The festive holiday season has always been something I’ve looked forward to. Growing up, it felt bigger than just our immediate families. It was about people coming together—cousins, family friends, and sometimes multiple families, or even people who simply felt like family—planning trips and celebrations as one.
Holidays meant shared itineraries, long drives, crowded dining tables, eating far too much, and the kind of chaos that only happens when everyone is together. At the time, that sense of community felt natural and effortless.
Over the years, that has slowly changed. Families are more spread out, lives are busier, and lifestyles have shifted, all of which have affected how and with whom we celebrate. Festive seasons don’t always look the way they used to.
The large group trips and shared traditions have become harder to coordinate, and in some cases, they’ve quietly faded away. Technology hasn’t helped either, as constant communication and social media can sometimes make moments together feel less intentional, and far rarer than they once were.
Today, celebrations often feel more fragmented—spent in smaller circles, across different time zones, or with just our nuclear families, rather than long days together.
This shift made me curious about how others experience the festive and holiday season now. Has the spirit of community really changed, or has it simply taken a different form?
To explore this, I spoke to members of the community about what celebrations once meant to them, how they feel about those changes, and the ways they continue to create connections during the holidays today.
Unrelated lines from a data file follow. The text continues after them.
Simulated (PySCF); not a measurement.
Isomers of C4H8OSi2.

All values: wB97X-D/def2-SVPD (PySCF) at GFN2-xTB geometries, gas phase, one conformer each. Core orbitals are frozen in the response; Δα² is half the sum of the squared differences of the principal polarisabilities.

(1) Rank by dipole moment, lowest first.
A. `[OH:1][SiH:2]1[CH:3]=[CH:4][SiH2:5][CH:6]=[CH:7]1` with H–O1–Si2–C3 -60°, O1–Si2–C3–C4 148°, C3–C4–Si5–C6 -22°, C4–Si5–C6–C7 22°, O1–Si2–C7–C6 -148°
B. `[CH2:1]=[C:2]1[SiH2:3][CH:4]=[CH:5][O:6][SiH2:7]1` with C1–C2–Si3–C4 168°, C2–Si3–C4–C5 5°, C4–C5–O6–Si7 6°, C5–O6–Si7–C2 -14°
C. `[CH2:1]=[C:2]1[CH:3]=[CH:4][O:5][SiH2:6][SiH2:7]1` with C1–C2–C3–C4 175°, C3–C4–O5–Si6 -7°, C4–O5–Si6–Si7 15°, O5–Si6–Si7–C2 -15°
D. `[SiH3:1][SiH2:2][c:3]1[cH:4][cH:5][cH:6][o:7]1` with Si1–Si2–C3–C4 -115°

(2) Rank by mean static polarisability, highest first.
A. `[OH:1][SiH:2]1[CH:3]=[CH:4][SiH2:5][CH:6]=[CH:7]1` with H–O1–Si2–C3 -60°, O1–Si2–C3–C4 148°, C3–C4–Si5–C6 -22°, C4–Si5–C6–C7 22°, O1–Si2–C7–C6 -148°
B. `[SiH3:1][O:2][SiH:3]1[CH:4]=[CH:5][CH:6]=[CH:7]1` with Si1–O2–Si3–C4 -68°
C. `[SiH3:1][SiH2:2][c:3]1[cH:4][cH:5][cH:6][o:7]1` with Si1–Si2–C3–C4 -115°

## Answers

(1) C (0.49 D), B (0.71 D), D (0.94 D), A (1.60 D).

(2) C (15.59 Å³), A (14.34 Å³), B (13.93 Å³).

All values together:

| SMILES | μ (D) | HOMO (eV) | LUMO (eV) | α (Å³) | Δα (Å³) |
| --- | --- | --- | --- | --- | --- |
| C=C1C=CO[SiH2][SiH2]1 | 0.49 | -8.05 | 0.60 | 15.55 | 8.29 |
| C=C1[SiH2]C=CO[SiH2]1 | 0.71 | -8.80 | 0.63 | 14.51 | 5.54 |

“Back in the days, during school times, I would be super excited for the December holidays. That’s when all of our families would get together, and we would plan trips to multiple hill stations in the vicinity—Kerala, Goa, Coorg, Ooty, etc.
My brother and I wouldn’t even sleep the previous day from all the excitement. Our exams would end, and we’d pack our bags the next day and leave. Most of our holiday vacations involved us all camping by a bonfire, enjoying songs and dance as a family.
But I think, as we grow older, we have different priorities and kind of merge out to make a place for ourselves in the universe. We’re all so spread out in different parts of the world that our planned ritual of year-end vacations never happens.
I’ve also come to realise over the years that for a well-deserved end-of-year break, I’d prefer catching up with friends over dinner and spending a week of vacation with family.
If given the chance, I would love to bring back the ritual of family vacations once a year back in India—going on long drives or taking long flights or train journeys, gossiping over the mundane and also arguing with our mum half the way, because what’s a family vacation without our mum’s pre-planning and cramming in early morning temple trips in an already packed itinerary?” [Laughs]
“Festivals and celebrations are really my favourite time of the year. I’ve always loved spending time with my family and close friends, and I cherish our traditions together.
However, festive community spirit has evolved meaningfully over the years, both within families and in society. In the past, celebrations were slower, more intimate, and centred around shared rituals that naturally brought people together.
Today, while life moves faster and traditions change, the essence of community remains. In my own family, we continue to honour what keeps us grounded—festive games, holiday movies, meaningful meals, and taking beautiful photos that become part of our shared history.
We also make it a point to celebrate with extended family, because creating a sense of belonging across generations is important to us. These traditions remind us that connection is at the heart of every celebration. And of course, with our dear friends—our chosen family—whom we cherish and spend quality time with, too.
At the same time, technology and modern travel have reshaped the way we celebrate. In the past, planning a festive trip meant relying on trusted tour companies. Today, everything is at our fingertips—from customising holidays to coordinating family gatherings without borders.
This shift has made celebrations more flexible, more personalised, and more accessible. Overall, the way we celebrate may have evolved, but the core spirit has not.
The true value lies in maintaining connection, embracing continuity, and creating meaningful traditions and moments, which is ultimately what brings communities and families together.
As a mother, I hold these family gatherings and traditions close to my heart. As my children grow, they will have memories of not only school and friends, but also quality family time—free of screens. Simple, traditional family bonding, which is priceless in this generation.”
“The spirit of community has definitely changed over the years, but it hasn’t disappeared. I think it has just evolved.
I do remember the time when the holiday seasons meant large, vibrant gatherings. Celebrations were not just immediate family but also included cousins, family friends, and even multiple families from the community.
Whether it was taking trips across Thailand or getting together for special events, it brought everyone together in a way that felt effortless. There was always shared laughter, meals, endless stories, and the joyful chaos of so many people under one roof.
For me, the festive spirit has always been about togetherness, whether shared in a big or small circle. So even though things have changed, the core feeling remains—the desire to connect, to celebrate, and to create memories with the people who matter.
Over the years, life has simply gotten fuller for everyone. Families have grown, moved, and settled into new work and school routines. Now, in my 30s, with children of my own and a home shared with my in-laws, my days look very different from the holidays I grew up with.
I still try to keep a balance between time with my in-laws, parents, siblings, and friends. Travelling or getting together is still so much fun, but coordinating big group trips or huge festive gatherings has become harder—though not impossible.
When those massive celebrations happen, they feel incredibly special. At the same time, I really appreciate the smaller but meaningful moments that come with celebrating in tighter circles.
Birthdays, conversations around the dining table, game nights—these smaller gatherings create space for deeper conversations. At the end of the day, it’s about priorities and the connections we choose to nurture.
As long as we’re together, in any form, the festive spirit is still very much alive.”